While it does have some features that help enable content filtering and encryption, it is clear that email security was not its primary focus.
Installation was not straightforward. The documentation provides a list of prerequisite software add-ons and knowledge bases (KBs) that must first be installed, and in the correct order. There are some installation scenarios that even require Microsoft Office itself to be reinstalled. Control of the product was done via configuration files. These needed to be stored either locally or centrally, and then each instance of the software was pointed toward those configuration files by way of registry keys, deployment of which was left as an exercise for the user. We at the SC Labs wound up storing the configuration files in a secure location on a file server and used group policy to push out registry changes to our test stations. While this worked well for us and we appreciate the flexibility that the approach offers, the whole implementation felt sloppy. We would have liked to see a more formal central administration tool, instead of merely some suggestions in the administrator's guide outlining what a web application could possibly do that the end-users write themselves.
The tool itself is an add-on for Microsoft Outlook and is designed to work in environments that have strict data classification requirements. On creating a new message, a series of new buttons are added to the toolbar, which allow the end-user to select how to classify the message (e.g., public, internal, classified and more). The software can modify the email body, placing tags or disclaimers based on the classification selections made at the time of sending. It also can scan messages and attachments to automatically classify a message, or prompt the user to apply a recommended classification. Message classes can be configured to provide message blocking based on keywords or recipients, and can scan Active Directory to provide classification based on group membership of the sender. Beyond that, however, it relies on external applications - the software doesn't do any of its own encryption and can only force digital signing or S/MIME if those features are already configured in the target environment. Additionally, end-users needing to scan PDF attachments are required to purchase an add-on from a third party. Also worth noting is the fact that the workstation operating system and the version of Outlook installed must match bit types.
Documentation comes as a 324-page PDF file. While there are hotlinks in places, there were no bookmarks, and so we found ourselves paging up and down quite often. The content itself was well done, with descriptive text and plenty of screen shots.

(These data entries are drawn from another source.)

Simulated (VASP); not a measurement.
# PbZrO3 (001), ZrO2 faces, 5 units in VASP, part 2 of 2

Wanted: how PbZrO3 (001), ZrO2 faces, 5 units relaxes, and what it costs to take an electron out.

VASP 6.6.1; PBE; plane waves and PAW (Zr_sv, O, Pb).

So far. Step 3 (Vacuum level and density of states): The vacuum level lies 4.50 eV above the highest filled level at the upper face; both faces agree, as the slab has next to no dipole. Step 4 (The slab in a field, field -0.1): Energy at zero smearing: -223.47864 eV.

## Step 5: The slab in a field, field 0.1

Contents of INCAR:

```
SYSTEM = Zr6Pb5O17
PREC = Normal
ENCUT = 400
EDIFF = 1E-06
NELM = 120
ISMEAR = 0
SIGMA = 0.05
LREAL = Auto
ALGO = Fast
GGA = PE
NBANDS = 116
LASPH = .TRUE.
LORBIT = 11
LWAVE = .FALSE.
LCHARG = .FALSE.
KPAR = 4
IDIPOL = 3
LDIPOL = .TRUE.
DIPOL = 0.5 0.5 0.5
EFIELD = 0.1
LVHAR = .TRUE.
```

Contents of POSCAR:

Customers receive eight-hours-a-day/five-days-a-week support, which provides access to phone and email technicians and access to the company's website support portal. This offers a knowledge base, user forums, FAQs and the ability to log support cases. Unfortunately, TITUS does not offer 24/7 support.
The tool retails for $26.95 per user based on 5,000-plus users, with a maintenance charge of $6.74/seat/year. Volume discounts are available.
While it’s a fine tool for categorizing messages, TITUS Message Classification shouldn’t really be considered an email security product.